How I took down my site and then fixed it with MemoLock.

TL;DR

When you do simple reads/writes to a cache, you risk having a ton of database queries when your cache expires (which can have disastrous effects). With MemoLock, only one process fetches while every other process waits. You can find a Redis MemoLock implementation for C# and Go here, and my Node/TypeScript implementation (which is fully tested and used in production) here.

Story Time

The website I work on allows users to join a queue.

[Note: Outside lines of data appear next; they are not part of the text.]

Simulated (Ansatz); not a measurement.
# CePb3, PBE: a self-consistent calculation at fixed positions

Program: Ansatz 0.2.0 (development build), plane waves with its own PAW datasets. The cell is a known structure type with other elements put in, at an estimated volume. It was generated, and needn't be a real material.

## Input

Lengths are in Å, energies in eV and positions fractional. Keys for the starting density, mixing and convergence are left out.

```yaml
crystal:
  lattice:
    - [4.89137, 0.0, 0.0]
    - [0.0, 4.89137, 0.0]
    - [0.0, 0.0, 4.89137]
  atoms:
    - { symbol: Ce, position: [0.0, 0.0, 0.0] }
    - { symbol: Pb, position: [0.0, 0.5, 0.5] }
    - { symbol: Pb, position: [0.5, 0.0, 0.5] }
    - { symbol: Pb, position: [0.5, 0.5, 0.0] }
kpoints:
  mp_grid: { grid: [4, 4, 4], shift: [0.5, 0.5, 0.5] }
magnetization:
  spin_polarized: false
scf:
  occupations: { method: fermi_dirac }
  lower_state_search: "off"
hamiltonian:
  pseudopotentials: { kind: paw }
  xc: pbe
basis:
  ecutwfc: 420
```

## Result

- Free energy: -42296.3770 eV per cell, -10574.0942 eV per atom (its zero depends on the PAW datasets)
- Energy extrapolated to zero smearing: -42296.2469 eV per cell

Screen Shot 2021-11-10 at 1.35.37 PM.png

Initially, when a user loaded the "queue page", we fetched how many users were in the queue:

SELECT count(*) FROM que_user WHERE "queId" = $1 AND "status" < $2

O(n) latency is manageable, since when you 4x your load, things slow down 4x, and you have time to improve it. However, when latency becomes O(n^2) (4x load -> 16x latency), issues can arise seemingly overnight.

One day...

One day, we had 5,500 users in the queue. Yay! Everything leading up to the event seems fine. We're only able to take a limited number of users from the queue at a time (let's say 500), so the event starts and 500 users are taken in the first wave. This is where things go wrong.

Nothing is loading. Whether it be because users are confused that they weren't in the first wave or something else, users begin to reload the page. I might not have noticed this before because, if this happens with 1,000 users, each request only counts 1,000 rows in the database. Postgres seemed to manage counting 1M total rows just fine. With 5,000, that's counting ~25M rows. Database is not happy. Query timeouts everywhere. People refresh multiple times because things aren't loading. Load increases even more.

Just cache it... right?

Indeed, the immediate solution is to cache. After I discovered the root cause, I added a cache with a 2 second expiration. Users might not get the exact count, but it won't be off by very much. (This could be improved by incrementing/decrementing the cache when a user joins or leaves to make it more accurate.)

This does technically have a race condition where there will be multiple requests when the cache expires. That's not a big deal, so long as we're fast enough to populate the cache... But what if another query slows down the database?

A couple months later

On one fateful day, another query causes high database load. Our "count query" starts timing out, but that means the cache is never populated. Suddenly, we're making even more database requests than before, which only contributes to the problem.

Screen Shot 2021-11-10 at 2.10.41 PM.png

Memolock

The answer is memolock. Redis and Instagram have both written articles regarding this issue. The solution is rather simple: One process fetches, and everybody else waits for the cache to be populated. When things get slow, only one SQL request will go through at a time. The actual implementation is trickier because you need to handle locks timing out, processes crashing, and missed Redis pub/sub messages.

Luckily, some libraries exist. You can find an implementation with Redis for C# and Go here, and my Node/TypeScript implementation (which is fully tested and used in production) here.

Screen Shot 2021-11-12 at 11.48.13 AM.png Cache all the things. Then cache harder.

Conclusion

That's MemoLock, the next step on your caching journey. With a library, you don't even need to think about the locking. The overhead is low, so even if you don't need it, you're only making a couple additional Redis queries when populating the cache. If you do need it... you might be sorry that you don't have it.

import MemolockCache from 'redis-memolock';

const cache = new MemolockCache();

function getUsersInQueCount(queId: string) {
  return cache.get(
    // Key
    'que-user-count:' + queId,

    // Cache for 5 seconds
    { ttlMs: 5 * 1000 },

    // When not cached, count # of users in a
    // queue with a database query.
    () => countQuersWithDb(queId),
  );
}